[Date Prev][Date Next][Thread Prev][Thread Next][Date Index][Thread Index]

Re: Requiring charset parameter on +xml types?



Hello Mark,

As far as I understand, for text/...+xml, the charset parameter
is very close to being required (by using the general MIME default
of us-ascii, which overrides any internal information).
For application/...+xml (or others such as image/...+xml), the
internal information is relevant if there is no charset parameter.
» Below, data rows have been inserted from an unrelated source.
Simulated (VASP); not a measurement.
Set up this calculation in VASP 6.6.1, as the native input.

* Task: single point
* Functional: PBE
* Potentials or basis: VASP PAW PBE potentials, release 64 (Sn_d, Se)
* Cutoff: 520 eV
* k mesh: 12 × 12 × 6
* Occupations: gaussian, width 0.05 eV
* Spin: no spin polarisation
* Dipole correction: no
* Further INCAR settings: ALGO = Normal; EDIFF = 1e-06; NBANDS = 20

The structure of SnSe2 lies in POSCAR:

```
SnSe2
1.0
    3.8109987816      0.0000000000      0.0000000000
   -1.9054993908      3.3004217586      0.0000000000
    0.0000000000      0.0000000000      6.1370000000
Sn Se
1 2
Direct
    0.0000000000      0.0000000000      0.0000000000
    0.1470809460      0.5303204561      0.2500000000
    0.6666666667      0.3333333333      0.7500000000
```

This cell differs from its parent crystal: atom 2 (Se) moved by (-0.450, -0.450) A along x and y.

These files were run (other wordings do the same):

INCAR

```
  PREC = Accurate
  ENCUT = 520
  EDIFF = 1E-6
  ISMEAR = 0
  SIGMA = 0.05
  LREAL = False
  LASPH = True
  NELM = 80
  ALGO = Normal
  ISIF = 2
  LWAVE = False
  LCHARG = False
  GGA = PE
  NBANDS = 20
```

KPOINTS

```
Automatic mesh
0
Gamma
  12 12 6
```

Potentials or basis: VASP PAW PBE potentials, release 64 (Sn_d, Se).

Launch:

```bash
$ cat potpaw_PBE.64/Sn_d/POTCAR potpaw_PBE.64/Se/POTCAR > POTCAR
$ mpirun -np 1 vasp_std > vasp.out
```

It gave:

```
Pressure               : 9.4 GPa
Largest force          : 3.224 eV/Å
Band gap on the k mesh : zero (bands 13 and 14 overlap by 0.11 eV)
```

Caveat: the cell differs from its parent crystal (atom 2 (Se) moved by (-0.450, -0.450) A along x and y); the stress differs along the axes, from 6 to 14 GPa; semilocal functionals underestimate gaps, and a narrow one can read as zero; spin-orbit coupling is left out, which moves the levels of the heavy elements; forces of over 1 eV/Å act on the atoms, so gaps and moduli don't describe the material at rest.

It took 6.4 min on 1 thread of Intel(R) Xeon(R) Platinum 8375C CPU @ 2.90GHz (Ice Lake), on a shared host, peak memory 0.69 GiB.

To solve the problems, the following things should help:

- Help to make system administrators, webmasters, and so on,
  aware of the fact that they have to allow settings and have
  to make them.
- Maybe to define a type application/html+xml for use by those
  people who want to just ship files around.
- For text/html+xml (and that would work for all types, actually),
  beef up the servers so that they can use the information in the
  file to set the charset parameter correctly.
  [Sorry to be a bit lengthy here, but I just almost got excited
   about this idea.]
  This would work about as follows:
  - Server detects that content type of outgoing stuff is +xml.
  - Server verifies that there is no setting for the charset
    parameter in the configuration.
  - Server peeks into the data to check for a BOM and/or for an
    encoding declaration.
  - Server sets charset parameter.

  Please note the following:
  - If this feature is introduced into a server without any
    configuration options, the only potentially undesirable
    effect is to label files that were intended to go out
    as defaulted to us-ascii as utf-8 explicitly. But this
    is in no way a problem, because every us-ascii file is
    a utf-8 file (this means no wrong labels), and because
    the chance that a receiving XML processor understands
    utf-8 are higher than for us-ascii (utf-8 is required,
    us-ascii is not).
  - Such a feature has been the idea behind <meta http-equiv,
    but it turned out that the lookahead length and processing
    effort for that is much too high. For the xml encoding
    declaration, things look much better.

Regards, Martin.

At 00/10/13 13:52 -0400, Mark Baker wrote:
Greetings,

At the HTML WG f2f yesterday, it was proposed that we should require the
use of the charset parameter on the XHTML media type.  This came up in
the discussion over whether the media type should use application/ or
text/.

Would requiring this parameter help solve the problem of those broken
web servers that I've heard about that mislabel non-US-ASCII encoded
text/* content as US-ASCII?

Are the any other issues/pros/cons we should be aware of for requiring
this parameter?

Thanks.

BTW, for W3C members that are interested (i.e. it's not required reading
to grok this message - mustUnderstand = 0 :-), the IRC log of the
conversation is available at;

http://lists.w3.org/Archives/Member/w3c-html-wg/2000OctDec/0104.html

MB